Wednesday, December 15, 2010

Cats Getting Comfortable in St. Martin






Hi everyone. Today is our 2nd full day here and it's getting kind of "cool". Not comfortable cool, but "cool". I know enough not to complain to my buddies in NY about the weather here as I sit in a waterfront internet cafe and all of the beautiful french men and women walk by, oh so chic...and it is about 80 degrees and we're all in "T" shirts and shorts and sandals.
Yesterday we spent the afternoon in the air conditioned marina office typing yesterday's blog and ventured out about 5:15. The air was so balmy and comfortable and the light so beautiful. The waterfront around where the boat is moored (fore and aft mooring balls, pictured above) is like a little French village filled with bistros and stores, both local and places such as Cartier and Mont Blanc and any other high end store that can be found on Fifth Avenue. Roger says this scene reminds him of the inner harbor of Nice except these are pleasure boats instead of fishing boats.
While I type this, Roger is off running some errands and when he returns we will have some lunch and then head over to the Dutch side in our dink. The dink is our car and will be for the forseeable future. I'm seeing how important it is to have a dink with a hard bottom (our dink's bottom is soft and won't handle the rough water, when it happens, as well as one would with a rigid bottom) and a more powerful engine. Maybe I'll make a placement and buy us a present. We shall see...
I've posted some pictures of Alpha Girl & Whitty and can hopefully fill in some details surrounding the pictures...so, here goes.
One of the uppermost pictures is of my Whitty's tush. He is digging between the pillows for one of his favorite toys which is a sparkly red ball that he chases and which sheds little sparkly red threads all over. I wouldn't change having them aboard but there is definitely a price to be paid in having their hair...their litter dust and their toys as constant companions. The picture of Whitty up near the bowsprit is about as close as he gets to the edge. He is a cautious cat for which I am grateful because I don't think my heart could stand having another wild and crazy cat in addition to Alpha Girl who fears nothing! Why stay on the edge if you can tiptoe out right onto the bowsprit and straddle it?
The other picture at the top may not have been taken on this voyage but rest assured the top of the bimini is one of Alpha Girl's favorite perches. Whitty NEVER dares to go up there! Actually, AG moves way above the bimini. She frequently ventures onto the boom, which is of course even higher. In fact she will...if another boat is close enough, leap across the water to jump on the boat. She's a fun girl to have around but quite the troublemaker. The picture of us moored shows us close to the boats on either side but too far for her to make the leap.
About 4-5 days ago when Roger & I returned to the boat we noticed a pool of water on the table below one of the open hatches as well as on the cabin sole floor. Had it rained? There wasn't water below any of the other open hatches so how could this be? What happened? The answer came in the appearance of Alpha Girl from the aft cabin and while she was mostly dried off it was clear she had been submerged in water...like she'd had a bath, or like she'd fallen into the great blue sea. This will never be fully explained (without an on board video camera) but we can assume that she had her first fall into the water and she had gotten herself back on the boat!
In the last picture, if you look closely at the bottom right corner of the rear swim platform, you can see the braided line that Roger fashioned for the cats to use to climb on board if they fall in while at anchor or on a mooring.
On the overnight trip, the cats presented another aspect of the challenges of sailing with them: We were life jacketed, harnessed and tethered to a line that runs around the cockpit floor, to prevent falling off and with lights and whistles we can use to signal if we somehow did fall off. But not the cats. But they wanted out and not just to stay in the cockpit. Eventually we collared and leashed them and let them roam, but only in the cockpit.
We seem to have the picture problem solved so keep coming back and we will give you more.

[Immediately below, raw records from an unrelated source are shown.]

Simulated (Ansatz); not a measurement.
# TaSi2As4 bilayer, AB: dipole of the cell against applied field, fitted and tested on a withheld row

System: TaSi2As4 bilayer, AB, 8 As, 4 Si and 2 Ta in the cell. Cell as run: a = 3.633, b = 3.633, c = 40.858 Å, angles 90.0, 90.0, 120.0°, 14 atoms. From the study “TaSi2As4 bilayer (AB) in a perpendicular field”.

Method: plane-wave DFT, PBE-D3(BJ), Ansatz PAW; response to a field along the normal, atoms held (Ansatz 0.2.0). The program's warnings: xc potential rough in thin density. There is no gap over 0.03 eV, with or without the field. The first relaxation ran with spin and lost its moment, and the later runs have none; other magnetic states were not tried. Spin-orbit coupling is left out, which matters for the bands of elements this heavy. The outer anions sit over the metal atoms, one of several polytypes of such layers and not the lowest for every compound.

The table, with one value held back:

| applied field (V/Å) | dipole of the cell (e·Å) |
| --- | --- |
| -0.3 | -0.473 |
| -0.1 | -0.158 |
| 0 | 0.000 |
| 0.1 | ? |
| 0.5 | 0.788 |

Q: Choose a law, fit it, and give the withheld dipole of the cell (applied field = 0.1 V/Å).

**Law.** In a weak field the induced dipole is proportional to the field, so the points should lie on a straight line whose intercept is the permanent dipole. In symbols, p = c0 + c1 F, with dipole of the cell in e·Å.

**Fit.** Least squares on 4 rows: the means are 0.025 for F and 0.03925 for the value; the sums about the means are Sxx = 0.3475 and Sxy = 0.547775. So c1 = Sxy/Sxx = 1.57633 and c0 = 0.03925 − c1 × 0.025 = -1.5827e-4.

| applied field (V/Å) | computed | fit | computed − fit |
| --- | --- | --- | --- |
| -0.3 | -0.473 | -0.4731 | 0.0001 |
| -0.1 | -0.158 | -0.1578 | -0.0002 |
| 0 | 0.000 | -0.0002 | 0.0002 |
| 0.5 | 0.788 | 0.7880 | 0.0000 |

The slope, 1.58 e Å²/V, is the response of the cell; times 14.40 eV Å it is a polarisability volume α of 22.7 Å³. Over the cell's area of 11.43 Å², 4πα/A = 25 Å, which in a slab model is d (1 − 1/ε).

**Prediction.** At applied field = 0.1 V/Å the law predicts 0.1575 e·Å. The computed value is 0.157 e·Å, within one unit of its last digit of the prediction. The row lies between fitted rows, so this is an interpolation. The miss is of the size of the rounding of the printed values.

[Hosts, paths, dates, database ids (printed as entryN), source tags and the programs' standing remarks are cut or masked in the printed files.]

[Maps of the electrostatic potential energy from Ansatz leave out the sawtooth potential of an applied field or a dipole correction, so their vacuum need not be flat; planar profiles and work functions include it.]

Tuesday, December 14, 2010

St. Martin

Hi, whew! Another overnight for Ilene the sailor. We left Roadtown, Tortola at 3 PM on Sunday which is a day earlier than planned. The forecast called for mild winds from the northeast and the Captain predicted a more comfortable sail for his crew (me). As it turned out the wind was mild but from the east south east and so since it was on our nose and light, we motored the whole way. As we left the BVIs, passing between ginger Island and Round Rock, we entered the Caribbean at last. The line of islands from Cuba, Dominican Republic, Puerto Rico and the Virgins mark the border between the Gulf of Mexico and the Atlantic to the north, and the Caribbean to the south. Roger was so excited to be going where he had never sailed before.
It turned darkish by 6 PM and Roger and I...as is our new custom, showered in the cockpit. It is one of my favorite activities as it keeps the cabin cleaner and an out door shower is something I've always enjoyed.
We had the auto pilot on the whole way and we arrived in Marigot Bay on St. Martin at about 7:30 the following morning. It is really dark out in the ocean at night, particularly after the moon set at about midnight. Our watch schedule was pretty haphazard. Roger tried to sleep after dinner (pan fried steak & onions with toasted cheese bread all cooked by moi on a gimbled stove and oven) at about 8 but I woke him up for some reason at about 10:30. He then continued to take cat naps of an hour or so every so often and I kept watch in those intervals. I tried not to let my mind freak me out by thoughts of how little we are in this vast ocean and how if something went wrong I would die. I don't understand the morbidity of those thoughts and the good news is that I was able to comfort myself by remembering how confident Roger is in his abilities and how much I trust him and how safe he makes me feel. I played music in the cockpit during my watches and it really makes the time go faster for me. No-one can hear me sing, not even Roger as the noise of the engine muffles any sound I make.!
Shortly before dawn as we were within 10-15 miles of our destination, the traffic picked up. Before that time we saw the lights of only 3 other ships throughout the many dark hours. But in that last couple of hours we saw the very bright and large lit silhouette of what were obviously cruise ships very slowly making their way to the same island. One of the ships, Ventura, was so close to us that Roger got on the VHF and said "Cruiseship heading for Marigot Bay this is the sailing vessel Ilene two miles off your bow, over." At two miles off, at night, all lighted up, he looked even bigger than he was. He identified himself and said he was actually on his way to the Dutch- side port of Philipsburg, and turned to the right to pass behind us. Roger thanked him.
So, after anchoring in the bay outside town we ate a hearty breakfast and napped. The breakfast was good but the nap delicious. Roger and I then headed by dink at about 2:30 to check into immigration...we bought a new sim card for local phone, and we walked around Marigot getting a bit familiar with the town. We investigated a luxury marina called Port Louis and then walked to Simpson Lagoon and found Port Royale Marina where we moved to today. We are on a fore and aft mooring and have showers, laundry and internet access for 40 euros for the week. Pretty cheap!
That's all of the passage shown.